By On Basketball John Feinstein
Sunday, February 3, 2008
The most remarkable story in college basketball this season actually began five years ago, when a son said something he thought his father already knew: "I've always wanted to coach with you."
It is the story of a school that went 20 years between winning seasons before going 17-15 a year ago. It is the story of a team picked to finish ninth in the Missouri Valley Conference that instead leads the league and is 20-1 after last night's win over Indiana State. It is the story of Drake University, a tiny, academic-minded school in Des Moines that last knew real basketball glory before man landed on the moon.
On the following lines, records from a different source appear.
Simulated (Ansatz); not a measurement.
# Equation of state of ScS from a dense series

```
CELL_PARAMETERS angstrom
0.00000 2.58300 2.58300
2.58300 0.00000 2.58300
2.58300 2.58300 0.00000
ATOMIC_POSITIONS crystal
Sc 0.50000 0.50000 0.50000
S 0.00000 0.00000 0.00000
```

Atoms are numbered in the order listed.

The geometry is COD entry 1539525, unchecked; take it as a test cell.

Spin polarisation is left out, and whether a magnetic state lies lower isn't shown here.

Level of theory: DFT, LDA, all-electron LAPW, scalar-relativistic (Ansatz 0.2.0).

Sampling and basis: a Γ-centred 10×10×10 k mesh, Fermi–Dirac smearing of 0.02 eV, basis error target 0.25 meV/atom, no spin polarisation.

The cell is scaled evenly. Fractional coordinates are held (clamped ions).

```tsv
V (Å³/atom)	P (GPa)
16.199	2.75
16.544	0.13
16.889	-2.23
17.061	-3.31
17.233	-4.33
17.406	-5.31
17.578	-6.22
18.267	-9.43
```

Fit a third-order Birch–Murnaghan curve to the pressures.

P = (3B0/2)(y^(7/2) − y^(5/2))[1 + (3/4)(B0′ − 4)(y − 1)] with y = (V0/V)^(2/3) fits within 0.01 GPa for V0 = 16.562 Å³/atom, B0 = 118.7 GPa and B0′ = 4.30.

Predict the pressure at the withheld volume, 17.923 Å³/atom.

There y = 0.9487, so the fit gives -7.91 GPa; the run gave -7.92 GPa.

Keno Davis always had figured his father, Tom, understood how much he would enjoy working for him. Keno had grown up sitting on his dad's benches from Boston College to Stanford to Iowa -- all places where Tom Davis had known coaching success. Keno graduated from Iowa and got into coaching, working for Bruce Pearl at Southern Indiana and then for Gary Varner at Southeast Missouri State.
When Iowa decided it wanted someone younger to coach its team (Steve Alford was both hot and available at the time), Tom Davis was pushed into "retirement" in 1999 even after taking the Hawkeyes to the round of 16, where they lost to eventual national champion Connecticut.
"I told people then I was not retired," Tom Davis said earlier this week. "I was only 60. I was willing to come back for the right job."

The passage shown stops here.